INTHE HIGH COURT OF SOUTH AFRICA

(WESTERN CAPE DIVISION, CAPE TOWN)

CASE NUMBER 12808/2017

In the matter between

LATERAL DYNAMICS (PTY) LTD                                                                          Applicant

vs

WONGA FINANCE SA (PTY) LTD                                                             First Respondent

LAURENS STRYDOM                                                                           Second Respondent

RUWALD LICHTENSTEIN                                                                        Third Respondent

JACOBUS CORNELIS KOORNHOF                                                      Fourth Respondent

 

JUDGMENT 24 JANUARY 2018

 

KUSEVITSKY AJ

[1] There are three applications before the court. The first is an application for leave to appeal against a judgment delivered by this court on 3 November 2017, where the court upheld a restraint clause contained in a Service Level Agreement ("SLA") concluded between the applicant and the first respondent on the one hand and restraint of trade provisions concluded between the Applicant and third and fourth respondents (also referred to as "the developers") as contained in their employment contracts, on the other. In terms of the order granted, amongst other things, the following order was made:

1. "The First Respondent is interdicted from employing, or continuing to employ, directly or indirectly, the third and fourth respondents, for a period of 12 months subsequent to the expiration of the contract on 30 September 2017.

2. The Third and Fourth Respondents are interdicted and restrained from being employed, directly or indirectly by the First Respondent, or continued to be employed by the First Respondent, directly or indirectly, for a period of twelve months subsequent to their resignation on 30 June 2017.

3. The First Respondent is ordered to pay the costs of this application on a scale as between attorney and client.

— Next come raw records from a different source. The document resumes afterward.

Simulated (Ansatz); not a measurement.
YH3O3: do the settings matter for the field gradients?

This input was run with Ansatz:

[2] Also before the court is an application in terms of Section 18 of the Superior Court Act 1O of 2013 for an order that the operation and execution of the judgment shall not be suspended pending the application for leave to appeal and if leave is refused, pending any further petition or application for leave to appeal. Applicant further requests that the First, Third and Fourth Respondents be ordered to comply with the Order of 3 November 2017 within 24 hours of the order granted. The third application is an application in terms of rule 6(15) to strike out certain portions of the replying affidavit in the section 18 application. For convenience, I refer to the parties as they are cited in the main application and as argued before me.

[3] The material facts are recorded in the judgment that is the subject of the present application. It is apposite however to reiterate that the first respondent was found to have breached clause 27 of the SLA and interdicted from employing the third and fourth respondents (also referred to as 'developers' herein) for a period of 12 months from the date of their resignation which restraint, according to the papers, would terminate on 30 June 2018 and 30 September 2018 respectively. The developers left the employ of the first respondent and returned immediately after the application for leave to appeal was filed.

[4] Ideal first with the application for leave to appeal. The test to be applied in an application such as the present is that referred to in s 17 of the Superior Courts Act, 10 of 2013. Section 17(1) provides:

"Leave to appeal may only be given where the judge or judges concerned are of the opinion that –

(a)  (i) the appeal would have a reasonable prospect of success; or

(ii) there is some other compelling reason why the appeal should be heard, including conflicting judgments on the matter under consideration;

(b)  the decision sought on appeal does not fall within the ambit of section 16 (2) (a); and

(c)  where the decision sought to be appealed does not dispose of all the issues  in the case, the appeal would lead to a just and prompt resolution of the real issues between the parties."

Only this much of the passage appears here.